2. Sri Lankan president concedes defeat in electoral upset. In the first presidential election since the end of the Sri Lankan civil war in 2009, former President Mahinda Rajapaksa conceded defeat to former ally and government minister, Maithripala Sirisena. Winning 51 percent of the vote, President Sirisena was sworn in on Friday in the wake of a contentious election. President Sirisena has promised to reform the island’s corruption-laced government and establish “equal relations” with India, China, Pakistan, and Japan. Though the United States welcomed the new president and peaceful elections, some experts speculate that Sri Lanka may begin to distance itself from China under the new administration.
3. AirAsia Flight 8501 from Indonesia to Singapore crashes. An Indonesian affiliate of the Malaysia-based airline AirAsia crashed in the Java Sea with no survivors en route from Surabaya, Indonesia, to Singapore on December 28. The crash was the third fatal airline accident involving a Malaysian airline in 2014. Thus far, rescuers have recovered 48 bodies out of 162 passengers and crew, and search and rescue teams detected pings believed to be from the plane’s black box recorder on Friday. The plane was found to have taken off without proper permits, and as a result, Indonesia’s Transportation Ministry levied sanctions against five airlines that have flown routes without authorization. It will also conduct investigations in five of the country’s largest airports. As CFR Senior Fellow Joshua Kurlantzick notes, Indonesia is known to have a poor flight safety record, especially when compared to other middle-income countries.
4. Violence in Bangladesh on the anniversary of January 2014 elections. On Monday, the one-year anniversary of the 2014 national elections in Bangladesh, four people were killed in political protests by the opposition Bangladesh National Party (BNP). In last year’s elections, which was boycotted by the BNP, over half the seats were uncontested, helping the Awami League to win more than a two-thirds majority. Opposition leader Begum Khaleda Zia, who has been confined to her office by security forces this week, called on her supporters to enforce a “nonstop blockade” after the government banned demonstrations. In another incident on Wednesday, police shot dead two protesters and rounded up hundreds more; a third person was killed by anti-government protesters in a separate incident as well.
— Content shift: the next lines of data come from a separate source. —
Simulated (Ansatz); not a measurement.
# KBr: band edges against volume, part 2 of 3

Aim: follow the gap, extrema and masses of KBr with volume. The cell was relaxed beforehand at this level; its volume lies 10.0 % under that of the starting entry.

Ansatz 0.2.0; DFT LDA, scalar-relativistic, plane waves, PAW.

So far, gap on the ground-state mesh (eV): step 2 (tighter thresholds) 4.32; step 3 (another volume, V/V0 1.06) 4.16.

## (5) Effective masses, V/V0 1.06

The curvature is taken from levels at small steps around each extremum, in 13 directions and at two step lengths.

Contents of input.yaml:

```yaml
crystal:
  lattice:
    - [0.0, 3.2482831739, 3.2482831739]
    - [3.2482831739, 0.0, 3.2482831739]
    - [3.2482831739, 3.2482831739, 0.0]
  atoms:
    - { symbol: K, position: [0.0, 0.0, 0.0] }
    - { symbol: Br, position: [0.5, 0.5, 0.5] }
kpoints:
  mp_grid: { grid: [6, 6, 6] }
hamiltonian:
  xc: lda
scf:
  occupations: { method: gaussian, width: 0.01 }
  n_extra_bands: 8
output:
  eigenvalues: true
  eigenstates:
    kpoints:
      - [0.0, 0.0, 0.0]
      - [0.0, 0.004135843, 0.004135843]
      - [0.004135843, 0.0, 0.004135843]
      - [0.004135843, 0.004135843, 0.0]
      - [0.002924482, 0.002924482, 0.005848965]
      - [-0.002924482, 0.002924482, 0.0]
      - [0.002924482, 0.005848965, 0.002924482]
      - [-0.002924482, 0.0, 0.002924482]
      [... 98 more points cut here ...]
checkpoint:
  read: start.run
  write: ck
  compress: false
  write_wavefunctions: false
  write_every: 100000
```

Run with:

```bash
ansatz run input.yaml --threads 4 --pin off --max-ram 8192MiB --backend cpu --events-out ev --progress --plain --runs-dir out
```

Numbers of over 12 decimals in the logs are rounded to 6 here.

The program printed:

5. The United States steps up sanctions on North Korea; South Korean nuclear plants hacked. Citing a U.S. FBI report that concluded North Korea was behind the damaging cyberattack on Sony Pictures last month, the White House issued an executive order on January 2 for sanctions that target North Korean leaders. The sanctions apply directly to three North Korean state-owned businesses and ten high-level individuals associated with the regime. The executive order expands U.S. sanctions on North Korea for its “provocative, destabilizing, and repressive actions and policies.” North Korea has denied it was involved in the attacks. The Korean Peninsula has been the focus of not just one but two cyberattack events, as a South Korean civil nuclear energy company was hacked in December, accompanied with the release of personal information of the Korea Hydro and Nuclear Power Company’s ten thousand employees. South Korean authorities have traced the attack to internet protocol (IP) addresses based in the northeastern Chinese city of Shenyang (which is also where the Sony attack is purported to have originated).
Bonus: “Nuts” Korean heiress indicted for endangering a flight. Cho Hyun-ah, former vice president at Korea Air and daughter of its chairman, is being indicted for violating aviation safety after going nuts on an airplane for being served macadamia nuts in the incorrect fashion. She stalled a flight bound for Seoul from New York’s John F. Kennedy Airport because a flight attendant gave her nuts in a bag instead of on a plate, and ordered the plane to return to the gate. She was indicted on five counts of violating aviation safety laws and interfering with safe navigation.